At HubSpot, we've big believers in continuous improvement. We hire stellar people, but no one is perfect. No team is perfect, nor any process, nor any piece of code.
One of my favorite things about Scrum is the end-of-sprint team retrospective. Each Scrum team meets, just the pigs, in private. They spend a little bit of time (or as long as they want) talking about what worked well, what didn't, why things worked (or not), and how to make it better next sprint. The outcome is a set of specific, concrete changes the team can try in the next sprint.
The Five Whys is a closely related concept. It's also about continuous improvement, one form of which is called Kaizen, from the Japanese word. I first learned about the Five Whys in graduate school, but then was reminded of it by Eric Ries, in his excellent Startup Lessons Learned blog.
The Five Whys is a fairly quick, transparent, and efficient way to do root-cause analysis. At HubSpot, the dev team does this for really serious bugs. It typically takes 30-60 minutes, and the outcomes is always satisfying. This works well for me, since I'm not a fan of long meetings and process just for the sake of process.

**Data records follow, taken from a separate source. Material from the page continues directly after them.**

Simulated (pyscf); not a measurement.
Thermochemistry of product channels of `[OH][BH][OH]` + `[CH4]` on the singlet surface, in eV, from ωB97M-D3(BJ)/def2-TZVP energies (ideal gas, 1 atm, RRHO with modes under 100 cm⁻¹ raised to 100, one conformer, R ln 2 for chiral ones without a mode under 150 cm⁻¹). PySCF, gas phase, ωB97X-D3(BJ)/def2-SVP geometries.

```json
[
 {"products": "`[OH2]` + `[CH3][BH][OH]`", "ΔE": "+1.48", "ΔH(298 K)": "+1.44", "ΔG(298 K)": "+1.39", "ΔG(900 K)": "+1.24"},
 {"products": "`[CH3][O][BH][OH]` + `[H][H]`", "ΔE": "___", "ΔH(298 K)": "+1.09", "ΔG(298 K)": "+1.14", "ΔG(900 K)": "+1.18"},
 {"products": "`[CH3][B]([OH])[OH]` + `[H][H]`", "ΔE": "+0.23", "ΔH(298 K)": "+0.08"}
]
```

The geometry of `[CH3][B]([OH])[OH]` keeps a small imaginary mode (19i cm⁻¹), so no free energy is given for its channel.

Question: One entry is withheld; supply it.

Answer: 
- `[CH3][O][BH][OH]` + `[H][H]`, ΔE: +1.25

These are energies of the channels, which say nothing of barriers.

One thing we believe is that "people need to be smarter" is not acceptable outcome or improvement. People will always make mistakes. No one is perfect, no code is perfect, no process is perfect. It's all about making things better and preventing future errors at every level.
In the future, we might start sharing the result of Five Whys analysis here. We may not be able to publish every single detail, because some data is customer-specific and thus confidential. But we'll try to be transparent about the process, the problems, our findings, and related metadata.
Would you find that interesting or valuable?
Do you or your company practice this sort of analysis? If so, have you found that it's worth the time?
Do you know anyone who's sharing their problems and findings in public like this?